Press Under Siege

India’s repressive tactics are now targeting the media in Occupied Kashmir.

By Ali Hassan Bangwar | June 2022

The valley of Kashmir has remained a flashpoint between the two South Asian nations - Pakistan and India. The two countries are locked in a contest and cold-war mentality since 1947. In the backdrop of India’s illegal and forceful occupation of the major part of the Kashmir valley against popular public will, the people have always resented the oppressive Indian regime. Courtesy of this Indian aggression, the region remained charged with turmoil and instability.

The people of Indian-occupied Kashmir have been suffering the repressive regime for decades. From demographic transitions of turning Muslims into a minority to undoing its long held autonomous status; from warnings of impending genocide to the worst records of human rights violation, the Indian administration continues to shrink space for its citizens through Draconian measures. One of the such dictatorial tactic is the media coup - a communication and media blackout of Kashmiris. The media has faced authoritarian curbs and duress ever since the Kashmiri freedom fighters rose against the Indian oppressive regime and faced Indian troops, to join Pakistan or emerge as independent state altogether. The ensuing fighting resulted in deaths and displacement of thousands. Despite the tensions and Indian pressure, occupied Kashmir’s media thrived - only to be stricken down in the aftermath of Mr. Modi’s ascension as PM.

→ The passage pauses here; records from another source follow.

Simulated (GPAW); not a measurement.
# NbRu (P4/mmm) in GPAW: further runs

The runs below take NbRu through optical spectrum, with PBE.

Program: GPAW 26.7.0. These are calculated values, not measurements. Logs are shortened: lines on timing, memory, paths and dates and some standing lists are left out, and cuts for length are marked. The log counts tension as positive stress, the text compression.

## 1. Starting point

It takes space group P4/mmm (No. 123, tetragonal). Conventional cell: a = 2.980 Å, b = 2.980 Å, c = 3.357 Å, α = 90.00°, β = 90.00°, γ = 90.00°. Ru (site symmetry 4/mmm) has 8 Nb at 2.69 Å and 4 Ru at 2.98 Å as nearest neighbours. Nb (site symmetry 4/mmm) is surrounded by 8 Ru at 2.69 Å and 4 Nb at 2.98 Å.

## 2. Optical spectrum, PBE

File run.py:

Though the people of Indian occupied Kashmir and journalists faced serious threats and worked in a warlike situation, revoking of the autonomous status of the region in August 2019 worsened the plight of the media. Amid frequent blackouts and curfews and international isolation from mainstream global coverage, local media and journalists have been the only sources of information in the valley.

Following the undoing of the autonomous status of the region, the coercion and harassment of journalists escalated to an unprecedented proportion. The government has enforced harsh media policies to tighten state censorship and curb independent reporting and journalism. Around four dozen journalists were raided, arrested and questioned on the charges of sedition and under counterterrorism laws. Many media people have been restricted from flying abroad.

The crackdown against the media and journalists is manifested in many other instances, such as extra-judicial detention of journalist Sajjad Gul under the controversial Public Safety Act (PSA) and the closure of the Kashmir Press Club in January, 2022.

The Kashmir Press Club had emerged as an important platform for journalists for support to colleagues facing government wrath. As the region’s largest registered body of professional journalists with membership over 300, the closure of KPC is the Indian government’s formal acknowledgment of treating media as a threat to a repressive regime. Despite the suffocation, the local press always worked under great strain.

However, the silver lock hanging at the KPC’s black gate in the heart of Srinagar is a reflection of India’s latest onslaught on the suffocating plight of media in the valley.

Media persons from other countries are not permitted to visit and report on Kashmir without the prior permission of the Indian Home Ministry. Though an exceptional rarity, the foreign correspondents permitted have to undergo deliberate strenuous procedures.

Human rights groups and organisations have not escaped Indian wrath. They are raided, apprehended and punished under anti-terror and oppressive laws.